Quadcopter

Code for the quadcopter can be found here.

In 2014, when the quadcopter craze was kicking off, I really wanted a reasonably large quadcopter. I decided it would be a lot more fun (and cheap) to build a quadcopter from scratch. As I later realized, this was quite a task. I bought the cheapest brushless motors and speed controllers I could find on Hobbyking that were specced to turn 10 inch propellers and strapped them to a crappy plywood frame. With basically no control theory knowledge, the quadcopter did not fly at all. The hardware was also lacking. The frame was not nearly stiff enough and the motors were not very consistent.

I came to realize that there were four critical steps to building a functional quadcopter—good motors, a stiff, lightweight frame, properly implemented control loops, and accurate attitude data.
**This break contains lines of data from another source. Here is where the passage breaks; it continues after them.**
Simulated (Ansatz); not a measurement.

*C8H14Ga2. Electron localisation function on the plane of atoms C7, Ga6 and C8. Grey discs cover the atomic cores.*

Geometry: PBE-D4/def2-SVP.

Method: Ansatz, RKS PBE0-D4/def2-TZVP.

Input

After doing some research, I found that my naive approach to PID control was doomed to failure. In order to control the pitch and roll of the quadcopter, I simply used the pitch and roll angles as the process variables and the thrust differential between the motors as the control variable. It turns out that pitch and roll angular velocities are much more appropriate control variables. To actually control the quadcopter's pitch and roll angles, I nested the angular velocity control loop inside of an angular position feedback loop. While this control scheme is mathematically identical to the original PID loops with an added double derivative (angular acceleration) term, the nested loops are easier to tune and handle conceptually.

A good feedback system needs to have fast and accurate feedback data. I used an MPU6050 accelerometer/gyro chip that I bought for a grand total of $2.99, and I got shockingly good data from such a cheap chip. The chip gives readings accurate to about five significant figures at 200 Hz, with a built in low pass filter. The main stumbling block for feedback was calculating the pitch and roll angles from angular velocity and accelerometer data. A really naive approach would be use the accelerometer to approximate which way is down. Accelerometer readings are generally noisy, especially when the accelerometer is mounted on a frame with four motors spinning at several thousand RPM. Even more critically, the accelerometer measures the sum of gravity and acceleration, so any movement of the quadcopter would confuse the accelerometer and the feedback systems. Another approach would be to integrate the gyroscope angular velocity readings, but this approach is also flawed. I originally found a library that implemented a Kalman filter that could run on the MPU6050 chip, but ultimately, I wrote my own Kalman filter that ran on the Arduino for increased control over the filtering process.

In order to tune the PID coefficients for the quadcopter, I wrote a Python program that simulated the quadcopter on one axis. I included simulated noise delays, and electrical characteristics of the motors in order to properly tune the quadcopter. Although I had to estimate the moment of inertia of the rotors and quadcopter, as well as the aerodynamic characteristics of the propellers, the PID coefficients from a well-tuned model worked fairly well in the real world.

The quadcopter is about as close to finished as it will ever be right now. However, I still have plans for improvement. I want to design a digital FPV system with a Raspberry Pi and a pair of Alfa AWUS036H WiFi adapters. With a barely legal 1 watt transmission power, I can get quite good signal strength pretty far away. I had attempted to run the FPV system with less powerful WiFi cards, but I ran into problems with the connection dropping and bad frames getting transmitted.